“Being Charlie” is a teen addiction drama directed by industry vet Rob Reiner and co-written by his son Nick Reiner. In a story that deals with the struggles of addiction and the idea that one has to want help before he or she can get it, this movie actually transcends the cliches and tropes of this particular type of movie by being both completely unpretentious and very clear about the story and characters and how they progress from beginning to end. A story like this could easily fall into “after school special” territory, but here it is a fully realized and emotionally true tale of tough love, hard choices and dangerous living.
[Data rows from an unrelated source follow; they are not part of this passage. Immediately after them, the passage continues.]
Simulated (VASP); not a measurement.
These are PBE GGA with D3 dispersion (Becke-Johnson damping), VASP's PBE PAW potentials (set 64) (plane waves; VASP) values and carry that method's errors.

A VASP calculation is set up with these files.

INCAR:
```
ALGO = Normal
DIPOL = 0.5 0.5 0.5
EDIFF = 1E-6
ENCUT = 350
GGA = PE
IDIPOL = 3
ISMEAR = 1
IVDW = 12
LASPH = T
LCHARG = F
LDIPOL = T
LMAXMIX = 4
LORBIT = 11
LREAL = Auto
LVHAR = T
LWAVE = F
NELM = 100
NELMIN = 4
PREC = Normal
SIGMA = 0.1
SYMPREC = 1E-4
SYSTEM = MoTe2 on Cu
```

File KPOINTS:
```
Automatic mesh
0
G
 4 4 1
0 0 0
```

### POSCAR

Charlie Mills (Nick Robinson) starts the movie by turning 18 years old while in a youth drug rehab program somewhere in Utah, and he uses his newly acquired legal status as an adult to walk out of that place. He hitchhikes back to Los Angeles to go home to his parents, and along the way manages to steal some pain pills and get fucked up, so we know right away that the drug rehab program did not work for him. Making matters worse is his best friend Adam (Devon Bostick) who picks him up at a bus stop to take him home, and Adam himself is a heavy drug user and hence an enabler, so while he says he wants to help Charlie and provide support, he also provides thinks like other drugs, and even giving a joint to an addict can cause an avalanche of problems. Also his parents want to help, but his father (Cary Elwes), a movie star turned politician, is in the midst of a campaign for governor of California, so he’s just trying to keep the full extent of his son’s problems under wraps, which means coercing him to enter an adult rehab facility. At this facility, Charlie meets a fellow troubled youth named Eva (Morgan Saylor), and while they manage to hit it off, the nature of their confinement and their respective issues makes their relationship just that much more complicated.
“Being Charlie” is a strong movie because it manages to capture not only the constant struggle of being an addict – the cravings, the relapses, the fear of relapsing, the disappointment of letting others down – but it also shows how that struggle affects other people. Charlie’s parents argue how best to approach this problem, Charlie’s best bud feels bad for him but also doesn’t help him in the proper way, even people Charlie just met find themselves affected by his addiction pretty quickly and they respond in different ways, ranging from anger to pity. And this movie never judges Charlie or anyone else around him, but instead just shows us how something like this can happen, how someone with plenty of opportunity and support can still end up on the streets, trying to score, getting mugged, and just generally having a rough go at it. We can choose to look down on Charlie when he refuses help, or we can pity him, but that is our decision to make, just like it is the decision of the people around him.
A movie like this relies heavily on both its story and actors, so the fact that they nailed both is what makes this work. Rob Reiner’s been around the block and he’s directed more than his fair share of cinematic classics, and with “Being Charlie” he is obviously smart enough to let the characters and story do the work, he keeps it simple and straightforward and allows the drama to take center stage and it is a very welcome return to good filmmaking from the guy who helped shaped the 1980s with movies like “The Princess Bride,” “Stand By Me,” “This is Spinal Tap” and “When Harry Met Sally.” The depictions of addicts and addiction, the different approaches to dealing with addicts, the different ways addicts try to help each other and themselves, the crushing disappointment when a fellow rehab resident drops out, this all rings very true and comes across as genuine and accurate. There is some real pain and loss in this story, and it must come from a real place, which is why it doesn’t feel like overly dramatic pandering horseshit, and every actor from lead Nick Robinson on down through the rest of the call sheet just nails their performances, breathing life into these sharply drawn roles. Even when we think a character is going to remain one-dimensional the whole movie, they open up and reveal something about themselves that just feels right in that moment, and it makes “Being Charlie” a richer narrative.
Without a central hook or easy to sell concept, I don’t know how well “Being Charlie” will make the rounds, or if it will end up going straight to streaming video services where it will have to struggle to get noticed among all the other riff-raff, but this is a definitely a strong drama worthy of being seen and would surely be appreciated by most people who see it and recognize the real pain as well as the earnest hopefulness that makes this a memorable movie.